In any event, the Court’s decision in Shelby County both supports the Commission’s defense and confirms that, to the extent there is anything to dispute at all, the dispute belongs in Arizona’s courts. [...]
Whether the Commission misinterpreted the Voting Rights Act, or whether it is obligated to seek preclearance, does nothing to show that the Commission was putting up pretexts to hide partisan ends (assuming partisan ends are of constitutional concern in political redistricting). Plaintiffs ask for nothing short of an invasive second-guessing of the Commission’s legislative action, a result that encourages federal court actions challenging state redistricting plans and does nothing to preserve districting as “primarily the duty and responsibility of the State.” Id. (quoting Perry, 132 S. Ct. at 940); Cox v. Larios, 542 U.S. 947, 951-52 (2004) (Scalia, J., dissenting) (observing that challenges to legislative maps with deviations under 10% based on “impermissible political bias” are “more likely to encourage politically motivated litigation than to vindicate political rights” (emphasis in original)). [...]
For the foregoing reasons, the Commission respectfully requests that this Court uphold the constitutionality of the legislative map. If the Court needs to resolve any state-law issues prior to reaching its final determination, the Commission respectfully requests that it abstain under Pullman, so that the parties may promptly seek a state law determination in state court.
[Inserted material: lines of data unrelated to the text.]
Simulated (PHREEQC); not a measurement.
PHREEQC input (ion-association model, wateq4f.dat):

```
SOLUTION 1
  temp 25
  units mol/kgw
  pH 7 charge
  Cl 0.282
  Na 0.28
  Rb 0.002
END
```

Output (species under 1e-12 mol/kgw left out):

Additionally, the Navajo Nation filed an amicus curiae brief that includes some intriguing insight on why the US Supreme Court Shelby County ruling is of no consequence to Cantelme's complaint.
Shelby County does not affect the issues presented by the Plaintiffs in this case. Plaintiffs claim that the Legislative Plan violates the one person, one vote principle set forth in the Fourteenth Amendment and ask this Court to interpret the meaning of the equal population requirement in the Arizona Constitution. Dkt. 55 at 38-41. Plaintiffs did not, however, bring a claim under the Voting Rights Act, 42 U.S.C. § 1973, specifically they did not bring a declaratory action claiming that either Section 4 or Section 5 is unconstitutional; therefore, Shelby County has no impact on this Court's decision. In addition, this Court should abstain from interpreting Arizona's constitutional equal population provision.
In other words, as significant as the Supreme Court ruling that Arizona is no longer required to seek preclearance for changes to voting laws or procedures (including redistricting) is, that's NOT what the Harris case was about. And oh, by the way, Judge, since you're also thinking about whether a federal court should rule on this matter in the first place, we believe it's an eleventh amendment issue that should be left to the state courts. The Navajo Nation brief concludes:
The issue in this case is whether the Legislative Plan is constitutional. Shelby County does not impact this Court's analysis in that regard. The Commission was required to comply with the Fifteenth Amendment, which is enforced through the preclearance mechanism of Section 5. The facts demonstrate that the Commission considered numerous factors under state and federal law. Nothing in Shelby County bolsters Plaintiffs claims or impacts this Court's ability to review the federal constitutional question under the Fourteenth Amendment. The Legislative Plan is presumptively valid and Plaintiff's failed to rebut this presumption. Because the plan does not violate the federal constitution, this Court should follow Arizona's interpretation that the equal population requirement mirrors the federal requirement for legislative plans and deny Plaintiffs' request for relief. (emphasis mine)
Of course, Plaintiffs' request for relief was for the court to declare the legislative district map unconstitutional.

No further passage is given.